Teaching Elementary Statistics through the Concept of "LossFunction"
RUMA FALK
Descriptive statistics offer us several averages for a given set of variable numbers.
Most elementary courses introduce the mean (i.e., arithmetic mean), the median and the mode.
An average, which is supposed to characterise a given distribution of values, is never identical with all the values (except for the trivial case). Each possible suggestion of an average involves some inaccuracy. The answer to the question "what is the best representation of the numbers?" depends on what is meant by "best representation". One could interpret this to mean that the average incurs the least possible "cost" in terms of differences between the average and the actual values. Each definition of the "cost" could be minimised by an appropriate average. Asking students to pay (symbolically) the costs of the errors incurred through use of different averages might introduce the averages via the idea of the least combined error.

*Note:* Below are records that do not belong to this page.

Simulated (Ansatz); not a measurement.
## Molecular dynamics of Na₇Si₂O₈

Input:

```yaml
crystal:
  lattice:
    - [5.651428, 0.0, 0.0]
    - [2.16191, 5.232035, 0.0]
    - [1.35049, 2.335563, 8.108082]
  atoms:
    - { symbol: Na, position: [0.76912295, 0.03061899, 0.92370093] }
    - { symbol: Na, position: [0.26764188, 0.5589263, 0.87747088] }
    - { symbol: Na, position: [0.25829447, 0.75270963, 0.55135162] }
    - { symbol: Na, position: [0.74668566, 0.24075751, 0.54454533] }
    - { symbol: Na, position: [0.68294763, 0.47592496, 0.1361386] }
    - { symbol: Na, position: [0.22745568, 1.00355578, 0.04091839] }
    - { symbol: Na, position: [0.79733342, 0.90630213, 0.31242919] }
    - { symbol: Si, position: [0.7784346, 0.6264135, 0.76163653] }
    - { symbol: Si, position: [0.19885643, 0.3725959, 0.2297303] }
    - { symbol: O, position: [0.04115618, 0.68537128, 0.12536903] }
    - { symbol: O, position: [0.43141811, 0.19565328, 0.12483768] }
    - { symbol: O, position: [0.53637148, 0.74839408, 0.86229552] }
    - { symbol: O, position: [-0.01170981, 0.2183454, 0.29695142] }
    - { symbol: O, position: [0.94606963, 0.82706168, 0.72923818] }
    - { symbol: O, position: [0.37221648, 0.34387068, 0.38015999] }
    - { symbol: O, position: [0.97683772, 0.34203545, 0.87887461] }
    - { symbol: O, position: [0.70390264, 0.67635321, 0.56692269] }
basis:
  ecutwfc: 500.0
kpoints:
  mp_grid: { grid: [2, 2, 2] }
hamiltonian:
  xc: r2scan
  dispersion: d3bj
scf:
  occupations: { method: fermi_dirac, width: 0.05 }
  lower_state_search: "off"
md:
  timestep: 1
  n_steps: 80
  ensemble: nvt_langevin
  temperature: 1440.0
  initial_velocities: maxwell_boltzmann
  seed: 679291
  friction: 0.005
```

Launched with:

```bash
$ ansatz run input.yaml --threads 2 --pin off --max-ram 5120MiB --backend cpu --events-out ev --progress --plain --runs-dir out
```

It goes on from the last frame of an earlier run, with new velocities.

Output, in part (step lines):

The following procedure, which may be presented as a game in the classroom, has helped my students on both secondary school and college levels.
THE GAME
Number of participants: 2—6.
Materials:
1. A deck of cards, each bearing a positive integer. Optimally, the distribution of numbers on the cards should be skewed so that most random samples drawn from this population would have different averages. An example of a population of N = 100 numbers is given in Table 1.
2. Nine instruction cards (IC). Each IC specifies a different
possible loss function, that is, a rule for computing the player’s payment
for deviations from his or her suggested average. The instructions could
be stated either verbally, or by mathematical symbols, or in both forms.
TABLE 1












































Population averages: Mean = 10, Median = 4, Mode = 1.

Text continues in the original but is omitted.